6. The driver flips gpus-ready. nvidia-smi conf-compute -srs 1. Until that runs, every CUDA call returns CUDA_ERROR_SYSTEM_NOT_READY (802). The PKCS#11 libraries (libnvidia-pkcs11-openssl3.so) that gate the CC handshake also have to be on the loader path; without them the call is CUDA_ERROR_NOT_SUPPORTED (801).

Only at this point will vLLM start. Cold boot to "first token" on our infrastructure is roughly two minutes, almost all of it spent in steps 2–5 plus loading model weights through the CCSL channel.

The page-flip trick: TDX-private → TDX-shared

The single most important patch against the open-source NVIDIA driver is the one nobody talks about. By default, in a TDX guest, all of guest RAM is private — encrypted with a per-VM key the host never sees. That is exactly what you want for ordinary memory, but it is exactly what you do NOT want for memory you're about to hand to a PCIe device. The H100, even in CC mode, cannot see TDX-private pages directly. The bytes it would DMA are ciphertext under a key the GPU doesn't have.

There are two ways out. The default kernel path is to bounce: copy private bytes into a swiotlb buffer that lives in shared memory, let the device DMA from there, copy the result back. That works but it caps you at the swiotlb's per-segment limit (256 KB), it doubles the memory bandwidth on every transfer, and it adds a lot of CPU time to the hot path.

The faster way, which the patched driver takes, is to ask the kernel to flip the pages: take a range of pages that were allocated for DMA buffers (weight staging, copy-engine buffers, GSP message queues), call set_memory_decrypted() on them, and the TDX-module-mediated machinery converts those pages from private to shared. The page now lives in untrusted memory — but everything written to it from the host driver is already AES-GCM-wrapped under the CCSL key before DMA, and everything written into it by the GPU is encrypted with the same key. The plaintext only exists inside the H100. The TDX module correctly accounts the page as "shared" so it is not protected by TDX's own memory encryption; the protection has been transferred from TDX (CPU side) to CCSL (GPU side), not removed.

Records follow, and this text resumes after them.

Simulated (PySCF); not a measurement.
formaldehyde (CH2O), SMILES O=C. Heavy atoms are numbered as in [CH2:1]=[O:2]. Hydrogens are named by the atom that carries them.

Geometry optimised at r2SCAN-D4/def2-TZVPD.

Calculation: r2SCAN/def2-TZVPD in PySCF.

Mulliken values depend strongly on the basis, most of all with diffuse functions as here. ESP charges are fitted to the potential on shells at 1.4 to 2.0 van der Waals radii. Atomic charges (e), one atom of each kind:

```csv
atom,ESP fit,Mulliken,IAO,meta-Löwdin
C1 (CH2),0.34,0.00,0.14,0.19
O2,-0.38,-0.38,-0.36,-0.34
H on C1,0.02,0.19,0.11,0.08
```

Our patches that make this work live at patches/nvidia/:

  • 0002-sg-segment-size-limit. The upstream driver builds DMA scatter-gather tables with sg_alloc_table_from_pages(), which merges contiguous physical pages into single SG segments. On TDX those segments routinely exceed swiotlb's 256 KB ceiling and fail to map. We swap to sg_alloc_table_from_pages_segment(..., PAGE_SIZE, ...) so segments are capped at one page each. NVIDIA already does the same dance for Xen Dom0 (where xen_swiotlb has the same limit). The fix is a defence-in-depth even on the page-flipped hot path, where most buffers don't go through swiotlb at all.
  • 0003-pmc-boot-42-synthesis. On GCP A3 confidential VMs, reading the H100's PMC_BOOT_42 register through PCIe BAR0 returns zero — the hypervisor's PCI config emulation doesn't pass it through. Without that register, GSP-RM cannot identify itself as a GH100 and refuses to initialise. We synthesise BOOT_42 from the still-readable BOOT_0 register in the three RM functions that read it. This is the patch that, more than any other, separates "boots and runs" from "boots and refuses to load the firmware".

Why we use the open-source NVIDIA driver

NVIDIA ships two flavours of Linux driver: the proprietary one (nvidia.ko as a binary blob compiled against a stable interface), and the open-source kernel modules (github.com/NVIDIA/open-gpu-kernel-modules). Both produce the same nvidia.ko from the user's point of view.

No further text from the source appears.